NEW DELHI: Index heavyweights drove benchmark indices lower on Monday as higher valuations amid their failure to meet earnings estimates haunted investors.

Results of Reliance Industries and TCS and retail-focused banks such as HDFC Bank and Kotak Mahindra, missed Street estimates on one or several counts.

The deterioration in asset quality of retail-focused banks that are a measure of the health of the economy, is concerning, said analysts.

That answers why the Smallcap index fell just 0.39 per cent for the day, even as Sensex was down 1 per cent.

The 30-share index closed 0.99 per cent or 416 points lower at 41,529, while the 50-share Nifty closed 0.98 per cent or 122 points lower at 12,231.

For HDFC Bank, provisions, including those for bad loans and contingencies, jumped 37.6 per cent to Rs 3,043.6 crore in the December quarter from Rs 2,211.5 crore in the same quarter last year.

The bank’s retail growth moderated further to 14 per cent from 15 per cent in the September quarter. The stock fell 1.8 per cent to Rs 1,254.90 on BSE.

The bank reported its quarterly earnings on Saturday.

In case of Kotak Mahindra Bank, provisions and contingencies stood at Rs 444 crore for the quarter compared with Rs 407.93 crore in the September quarter. Provisions on a yearly basis towards advances increased 69 per cent over Rs 255.03 crore in the December quarter. This stock plunged 4.7 per cent to Rs 1,618.05.

“There is some rise in NPAs of these retail banks, considered the most efficient banks, which indicates that the economy is lagging,’ said G Chokkalingam, Founder and Managing Director of Equinomics Research.

Umesh Mehta, Head of Research at Samco Securities noted that even in the second quarter HDFC’s Aditya Puri had warned of some slowdown in October-December.

“So, it was known. But the stock market has its own rhythm. Now suddenly, the market has realised that valuations are high, the government has limited room for sops and Donald Trump impeachment is something serious,” Mehta said.

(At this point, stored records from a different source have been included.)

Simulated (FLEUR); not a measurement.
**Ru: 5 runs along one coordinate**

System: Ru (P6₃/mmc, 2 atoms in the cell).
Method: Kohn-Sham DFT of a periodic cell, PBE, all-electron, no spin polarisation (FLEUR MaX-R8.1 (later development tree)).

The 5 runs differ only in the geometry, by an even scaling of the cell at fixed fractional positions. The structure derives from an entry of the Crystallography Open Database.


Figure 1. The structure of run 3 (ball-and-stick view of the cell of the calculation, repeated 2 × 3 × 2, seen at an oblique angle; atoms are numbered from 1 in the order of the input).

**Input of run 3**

In case of Reliance Industries, analysts have cut FY20 estimates by 4-6 per cent on weakness in petchem business. CLSA has maintained ‘buy’ rating on the stock with a target of Rs 2,010. The brokerage cut EPS target estimate for FY20 by 6 per cent. JP Morgan has also cut FY20-22 EPS estimates for the firm by 4-5 per cent.

“We cut our FY20-21-22 Ebitda estimates by 4-2-1 per cent, factoring in weaker petchem margins although due to lower capex run-rate and strong Retail and Jio numbers retain our target price of Rs1,740,” Emkay Global said.

The stock fell 3.08 per cent to Rs 1,532.

In case of TCS as well, the December quarter numbers failed to enthuse investors.

“We continue to believe that TCS’ trinity of ‘growth’- scale-durability is challenged in the near to medium term. While TCS’ supply-side metrics continue to be industry-leading (margins, attrition, offshore leverage), risks on the demand side with macros (Brexit) and client specifics across core verticals remain,” said HDFC Securities.

TCS fell 2.16 per cent to Rs 2,170.25.